Filed Under:  Entertainment

Ceremonies open Armstrong Park once again

28th November 2011   ·   0 Comments

By Mary LaCoste
Contributing Writer

Louis Armstrong must have been smiling down from heaven as the park named in his honor was reopened Friday morning, Nov. 18. It was blessed with perfect weather and a happy gathering of school children, neighbors, city officials and interested citizens. There were speeches, music and enthusiastic applause.

The mayor spoke as did councilpersons and park officials. The National Park Service will be in charge of much of the space and operate a visitors’ center focusing on jazz history. Across the rear of the area is the beautifully renovated Mahalia Jackson Performance Center.

The jazz band included “Uncle” Lionel Batiste who remembered when his house stood on the ground cleared of homes to make way for the park over 30 years ago. He could remember the early days of the park when it was used for the Jazz Fest before it moved to the Fair Grounds. He may have also remembered Congo Square, adjacent to the park. It featured a fountain that danced to the Bamboola.
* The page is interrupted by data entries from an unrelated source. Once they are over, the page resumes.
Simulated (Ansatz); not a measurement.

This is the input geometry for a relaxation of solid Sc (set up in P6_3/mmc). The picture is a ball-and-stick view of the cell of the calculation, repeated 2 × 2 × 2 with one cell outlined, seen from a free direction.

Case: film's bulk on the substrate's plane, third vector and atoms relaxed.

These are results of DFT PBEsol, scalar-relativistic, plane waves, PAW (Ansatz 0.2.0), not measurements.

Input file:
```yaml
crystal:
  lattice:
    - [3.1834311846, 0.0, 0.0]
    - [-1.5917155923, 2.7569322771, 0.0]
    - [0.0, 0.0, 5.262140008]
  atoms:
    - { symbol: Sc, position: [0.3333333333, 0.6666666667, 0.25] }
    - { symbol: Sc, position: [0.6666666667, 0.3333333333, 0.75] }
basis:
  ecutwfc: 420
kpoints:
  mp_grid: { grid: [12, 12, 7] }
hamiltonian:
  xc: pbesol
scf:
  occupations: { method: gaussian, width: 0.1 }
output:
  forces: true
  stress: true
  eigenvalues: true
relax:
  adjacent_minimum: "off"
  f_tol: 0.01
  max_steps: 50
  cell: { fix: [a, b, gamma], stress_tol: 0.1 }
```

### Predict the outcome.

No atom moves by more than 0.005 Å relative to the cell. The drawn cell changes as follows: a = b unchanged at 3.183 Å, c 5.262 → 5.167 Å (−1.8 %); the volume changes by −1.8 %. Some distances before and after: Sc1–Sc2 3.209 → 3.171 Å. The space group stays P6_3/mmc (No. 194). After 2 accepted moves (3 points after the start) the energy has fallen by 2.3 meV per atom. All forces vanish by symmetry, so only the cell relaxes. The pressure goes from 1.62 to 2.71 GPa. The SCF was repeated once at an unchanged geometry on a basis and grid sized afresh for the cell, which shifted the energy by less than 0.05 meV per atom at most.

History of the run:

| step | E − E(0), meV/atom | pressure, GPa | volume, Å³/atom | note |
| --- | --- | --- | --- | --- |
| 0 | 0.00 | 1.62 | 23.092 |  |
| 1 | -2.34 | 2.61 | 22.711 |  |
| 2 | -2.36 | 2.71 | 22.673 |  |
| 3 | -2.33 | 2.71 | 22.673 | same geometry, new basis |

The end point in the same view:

Jennifer Jones, in full costume, led the group as it entered through the newly opened gate under the arch spelling out “Armstrong.” Inside, the people admired the new statues reflecting the history and genius of New Orleans music. Best of all, they saw the statue of Louis Armstrong on a new and more prominent pedestal.

Wandering, some discovered an antique rose garden salvaged after Katrina neglect by Leo Watermeier, who is the leader and inspiration of the Friends of Armstrong Park organization. He said, “We’re really happy to have the entire park open. Now we need to get a management plan in place so the park is properly maintained and security is improved.”

Those who wandered into the Congo Square noted that the old Municipal Auditorium sits unused and unrepaired but that the sign identifying the area as the “Cradle of Jazz” was still intact. To their surprise, the fountain in the center of the Congo Square pavement was dancing — and you could almost hear the Bamboola!

Indeed, Louis Armstrong was smiling.